On your score cards, it's a preliminary win for Jim Kenney and a loss for the beverage industry - and not just the sugary piece of it. Other losers are soda drinkers and retailers who sell it. The mayor's win came despite a rabbit punch to City Council Wednesday afternoon.
The rabbit punch came in the form of an admission during the hearing by city finance director Rob Dubow that - did we neglect to mention this? - a large chunk of the tax would be used to fill a hole in the city's fund balance, which is important to Philly's bond rating.
That's when mostly blindsided Council members learned that once (or if) they pass the new, improved soda tax at its June 16 session, $41 million will go to the fund balance rather than to pre-K seats, improvements to parks, schools, libraries and rec centers.

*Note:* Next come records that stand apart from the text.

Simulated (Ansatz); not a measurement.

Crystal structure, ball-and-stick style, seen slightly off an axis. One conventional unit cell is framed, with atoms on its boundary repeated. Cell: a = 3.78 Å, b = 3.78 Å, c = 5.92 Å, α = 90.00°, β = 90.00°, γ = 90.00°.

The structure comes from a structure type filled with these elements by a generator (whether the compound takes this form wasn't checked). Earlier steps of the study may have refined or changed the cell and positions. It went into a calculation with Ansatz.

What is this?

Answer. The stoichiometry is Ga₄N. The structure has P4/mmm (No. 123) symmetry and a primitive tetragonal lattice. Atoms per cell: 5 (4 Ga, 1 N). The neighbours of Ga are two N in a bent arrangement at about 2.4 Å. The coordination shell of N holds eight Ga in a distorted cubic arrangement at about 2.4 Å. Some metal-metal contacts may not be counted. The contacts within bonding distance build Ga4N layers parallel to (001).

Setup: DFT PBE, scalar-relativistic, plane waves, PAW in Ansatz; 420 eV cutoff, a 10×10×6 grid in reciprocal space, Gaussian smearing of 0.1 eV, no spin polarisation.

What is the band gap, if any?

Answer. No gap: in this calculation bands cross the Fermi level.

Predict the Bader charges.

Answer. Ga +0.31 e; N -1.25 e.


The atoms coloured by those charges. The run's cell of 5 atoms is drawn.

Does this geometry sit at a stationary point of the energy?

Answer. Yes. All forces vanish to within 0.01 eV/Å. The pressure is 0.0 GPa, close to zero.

Was that deceit by the administration? Dishonesty? Politics?
"We heard it was all about the kids, all about the kids," complained Councilman Bill Greenlee. "Now we heard it's also about the fund balance."
"What happened last night was vintage Vince Fumo," said one long-time political observer. "Keep them in the dark until the last minute and spring it on them." He didn't have to remind me Kenney learned the art of politics from the once all-powerful, and later felonated, state senator.
Although he asked for an astronomical 3-cent-an-ounce tax on sugary beverages to fund "quality, affordable" pre-K, plus improvements mentioned above, what Kenney got was a tax cut in half, to 1.5 cents an ounce, but extended to snare diet soda. The tax pain would be lessened, but also broadened.
This was Kenney's first major mayoral initiative. All along he said he (and "the children," of course) couldn't afford to lose and also said there was no other way to fund it.
There were other ways, but he wasn't interested in them. He had picked a scapegoat, Big Soda, and he was going to shake them down "for the school children," just as alcohol by the glass and tobacco had been shaken down earlier.
First the city drives soda out of the public schools, then demands it pay to fund pre-K. That's chutzpah.
During the months-long fight, Kenney cavalierly told people, such as the poor on whom the repressive tax would fall the heaviest, they could avoid the tax by switching to diet soda.
Now they can't.
So Kenney won this round, but it was a decision, not a knockout, and his cornerman is telling him he's got a few cuts on his red face that may leave scars.
Do you think most on Council enjoy being played for fools by the administration withholding the diversion of money to the balance fund?
Despite being a creature of Council, Kenney did not show that body the respect it demands. He played bait-and-switch on them.
Not-so-coincidentally, one day later City Council President Darrell Clarke called for hearings this summer to examine the city's operating budget and its financial health. In yo' face, Mr. Mayor.
Early on, Kenney felt he had nine votes for his insanely excessive 3-cent-per-ounce tax on sugary drinks, but that got derailed as often happens in politics. He might have had promises that melted in the face of consumer resistance.
A David Binder Research poll done last week showed only 38 percent of Philadelphians favor the 3-cent-an-ounce tax.
The reduction of the tax from 3 cents to 1.5 cents apparently gave him the votes he needed. Philadelphia now is poised to become the first major city to tax soda. It's been tried some 30 times before, but only tiny, wealthy, left-wing Berkeley, Cal., passed one, at only 1 percent. If the bill passes on Thursday, Philly will best Berkeley by 50 percent. We're No. 1. Take a bow.
Right up to the end, there was confusion as to which way Council would go, pondering the administration's 3-cent-an-ounce tax termed "ridiculous" by Clarke, who circulated 10 other options for coming up with the money.
On Tuesday, one day before the Council meeting, Councilwoman Cindy Bass sprung a proposal to increase the city real estate tax by nearly 7 percent over five years.
Before you could say whaaat?, it was withdrawn. I mean, about an hour later Bass yanked it, saying Kenney had the necessary nine of 17 votes.
And so he did on Wednesday.
Will he have the same nine on Thursday?
Probably, but it's conceivable he could lose some votes to teach him a lesson about disrespecting his former colleagues.